Monday, March 31, 2008

Comparing CHAR values

Here is a table with a single row of data.

SQL> create table my_tab (c2 char(2))
2 /

SQL> insert into my_tab (c2) values ('Y ')
2 /

1 row created.

SQL>

Which of the following queries will match that row?

select * from my_tab where c2 = 'Y'
/

select * from my_tab where c2 = 'Y '
/

select * from my_tab where c2 = 'Y '
/

If you said all three you get a cigar (providing you live in a jurisdiction where such infernal devices are still permitted).

SQL> select * from my_tab where c2 = 'Y';
c2
--
Y

SQL> select * from my_tab where c2 = 'Y ';
c2
--
Y

SQL> select * from my_tab where c2 = 'Y ';
c2
--
Y

The reason is due to Oracle's rules for comparing blank-padded datatypes. If the two values are of differing sizes Oracle pads the smaller variable with the requisite number of blank spaces. Obviously it is documented.

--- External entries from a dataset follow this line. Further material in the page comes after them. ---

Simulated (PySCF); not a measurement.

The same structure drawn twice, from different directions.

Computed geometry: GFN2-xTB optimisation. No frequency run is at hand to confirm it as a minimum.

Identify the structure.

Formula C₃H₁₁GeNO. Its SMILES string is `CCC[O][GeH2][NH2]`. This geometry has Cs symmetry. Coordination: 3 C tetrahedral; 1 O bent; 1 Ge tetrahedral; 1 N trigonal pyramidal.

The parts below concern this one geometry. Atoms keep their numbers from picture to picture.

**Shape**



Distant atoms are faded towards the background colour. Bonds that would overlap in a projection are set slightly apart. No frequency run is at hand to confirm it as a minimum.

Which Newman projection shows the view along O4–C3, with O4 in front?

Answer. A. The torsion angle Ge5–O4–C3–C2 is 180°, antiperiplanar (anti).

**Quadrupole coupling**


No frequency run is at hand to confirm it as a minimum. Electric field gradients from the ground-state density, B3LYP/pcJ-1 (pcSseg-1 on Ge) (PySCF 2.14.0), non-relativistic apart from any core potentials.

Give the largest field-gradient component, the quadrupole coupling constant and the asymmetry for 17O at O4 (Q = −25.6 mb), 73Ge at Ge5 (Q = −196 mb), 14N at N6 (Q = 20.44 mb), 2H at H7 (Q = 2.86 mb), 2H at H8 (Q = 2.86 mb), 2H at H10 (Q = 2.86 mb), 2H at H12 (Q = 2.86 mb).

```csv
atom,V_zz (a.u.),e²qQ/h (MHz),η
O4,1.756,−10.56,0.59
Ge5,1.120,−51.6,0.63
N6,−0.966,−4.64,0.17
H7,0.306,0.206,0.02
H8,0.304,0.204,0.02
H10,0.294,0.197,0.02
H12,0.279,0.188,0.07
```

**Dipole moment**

On the whole I think this is a boon - CHAR columns are a pain in the neck at the best of times, without having to worry unnecessarily about additional RPAD calls. This is unfortunate if you are relying on 'Y ' being different to 'Y'; but if your application depends on trailing spaces for data integrity then you probably have bigger problems.

8 comments:

Noons said...

why would CHAR still be used as a data type baffles me.

Worked once in an IBM site where all character fields were mandatorily defined as CHAR in all databases, be it db2 or oracle.

The theory was that it made for better performance as VARCHAR implies a lookup for the length while CHAR is fixed length.

Never been able to prove it one way or the other although I'm quite sure in db2 it must be terribly important...

anyways: I digress. good catch, Andrew.

Laurent Schneider said...

note the "like" operator is different.

SCOTT@LSC08> select * from t where x like 'x';
no rows selected
SCOTT@LSC08> select * from t where x like 'x ';
X
--
x
SCOTT@LSC08> select * from t where x like 'x ';
no rows selected

It used to be different until 9.2.0.5 (+- 10%) where they "corrected" to the appropriate behavior which is apparently correct

Anonymous said...

CHAR has to be there for backward compatibility and because, if it wasn't there, people would demand it. Maybe not for very good reasons, but it's free to leave it in.

I've never seen the performance improvements of char comparison over varchar2 actually demonstrated, though I've seen it quoted a few times. I suspect that when it comes to packing out the smallest variable to the length of the longest, any small performance gain is lost.

However, there is the space saving consideration. There is no length byte overhead. Thus for a one character column, it still makes sense to set it to char(1) as opposed to varchar2(1). Yes, disk is cheap and the overall impact on your database space usage is tiny, but heck it's a free saving.

SydOracle said...

Worth adding :
set serveroutput on

declare
v_v1 varchar2(1) := 'Y';
v_v2 varchar2(2) := 'Y ';
v_v3 varchar2(3) := 'Y ';
v_c1 char(1) := 'Y';
v_c2 char(2) := 'Y ';
v_c3 char(3) := 'Y ';
v_cnt number;
begin
select count(*) into v_cnt from my_tab where c2 = v_v1;
dbms_output.put_line ('v1:'||v_cnt);
select count(*) into v_cnt from my_tab where c2 = v_v2;
dbms_output.put_line ('v2:'||v_cnt);
select count(*) into v_cnt from my_tab where c2 = v_v3;
dbms_output.put_line ('v3:'||v_cnt);
select count(*) into v_cnt from my_tab where c2 = v_c1;
dbms_output.put_line ('c1:'||v_cnt);
select count(*) into v_cnt from my_tab where c2 = v_c2;
dbms_output.put_line ('c2:'||v_cnt);
select count(*) into v_cnt from my_tab where c2 = v_c3;
dbms_output.put_line ('c3:'||v_cnt);
end;
/

v1:0
v2:1
v3:0
c1:1
c2:1
c3:1

When you compare a VARCHAR2 to a CHAR, the results differ.
Two conclusions
1. When you use a literal in SQL, it is a CHAR, not a VARCHAR2. So a lot of people use CHAR and don't know it.
2. When comparing a CHAR to a VARCHAR2, the CHAR gets cast to a VARCHAR2, not the other way round.

PS. A nullable CHAR still has to store a length, or at least a null indicator. But the 'nullability' is actually a metadata property, so even a column declared as a NOT NULL CHAR(1) has a byte set aside for length.

Joel Garry said...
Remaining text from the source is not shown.